Before Hurricane Katrina breached a levee on the New Orleans Industrial Canal, the Army Corps of Engineers had already launched a $748 million construction project at that very location. But the project had nothing to do with flood control. The Corps was building a huge new lock for the canal, an effort to accommodate steadily increasing barge traffic.
Except that barge traffic on the canal has been steadily decreasing.
In Katrina's wake, Louisiana politicians and other critics have complained about paltry funding for the Army Corps in general and Louisiana projects in particular. But over the five years of President Bush's administration, Louisiana has received far more money for Corps civil works projects than any other state, about $1.9 billion; California was a distant second with less than $1.4 billion, even though its population is more than seven times as large.

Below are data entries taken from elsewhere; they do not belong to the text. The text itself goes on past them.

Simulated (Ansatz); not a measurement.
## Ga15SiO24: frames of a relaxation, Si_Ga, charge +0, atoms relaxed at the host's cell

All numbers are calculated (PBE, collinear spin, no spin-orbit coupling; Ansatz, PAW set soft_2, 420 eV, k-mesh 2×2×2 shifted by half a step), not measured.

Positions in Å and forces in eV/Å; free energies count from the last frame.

But overall, the Bush administration's funding requests for the key New Orleans flood-control projects for the past five years were slightly higher than the Clinton administration's for its past five years. Lt. Gen. Carl Strock, the chief of the Corps, has said that in any event, more money would not have prevented the drowning of the city, since its levees were designed to protect against a Category 3 storm, and the levees that failed were already completed projects. Strock has also said that the marsh-restoration project would not have done much to diminish Katrina's storm surge, which passed east of the coastal wetlands.
When the left side of the blogosphere began alleging that the levees failed because Bush didn't fund them, I originally had some questions, but no facts so I didn't post anything on the subject.
I wondered how much corruption in New Orleans, a city known for that problem, played into all of this, how much funding had been allocated to the city during the Clinton administration, and if, the levees that broke were in fact on the list of ones that needed to be fixed.
This article seems to answer all of those questions, and assuming it is accurate is a strong argument that no matter how much money the Federal Government had sent to New Orleans in the past 5 years the outcome would have been exactly the same.
I am still trying to get a handle on what went wrong in the aftermath of the hurricane. Basically I am sure that a lot went wrong, but to expect that a response to a disaster of this magnitude would go perfectly, no matter who was in the Whitehouse, is not living in the 'reality based community.' There may have been specific cases when someone was directly culpable and simply did the wrong thing. Looking into those possibilities is beneficial and we should do it.
There will be many more cases where disorganization was simply a result of the magnitude of the task, and the inevitable breakdown of modern infrastructure that allows better cordination in less disastrous circumstances. People at all levels had to act with incomplete information, and act quickly and as such mistakes will be made. The aphorism in war is that no plan survives contact with the enemy. I am sure a similar statement can be made about disaster plans surviving contact with disasters.
This doesn't mean we can't do better, and that we shouldn't look for ways to reduce the chaos in the future, taking lessons from where the Katrina response went wrong and where it went right. Indulging in partisan blame games tends to hurt, not help this process however, and that applies to the Democratic Mayor of New Orleans and the Democratic Governor of Louisiana as much as it does to President Bush.
There will be plenty of time, after the facts are known and can be more clearly analyzed to determine exactly what went wrong and why. In those cases when someone clearly failed to meet their responsibilities condemnation should occur. Mostly though, I am sure we will find that most of the mistakes were probably inevitble, and our views of them as 'mistakes' is a result of unreasonable expectations.
The response to Hurricane Katrina has been unprecidented in its scale. By any account the various authorities involved have mobilized more resources and saved more people quicker than at any other time in history. Unfortunately, the destruction and suffering left by Katrina is also unprecidented in this country.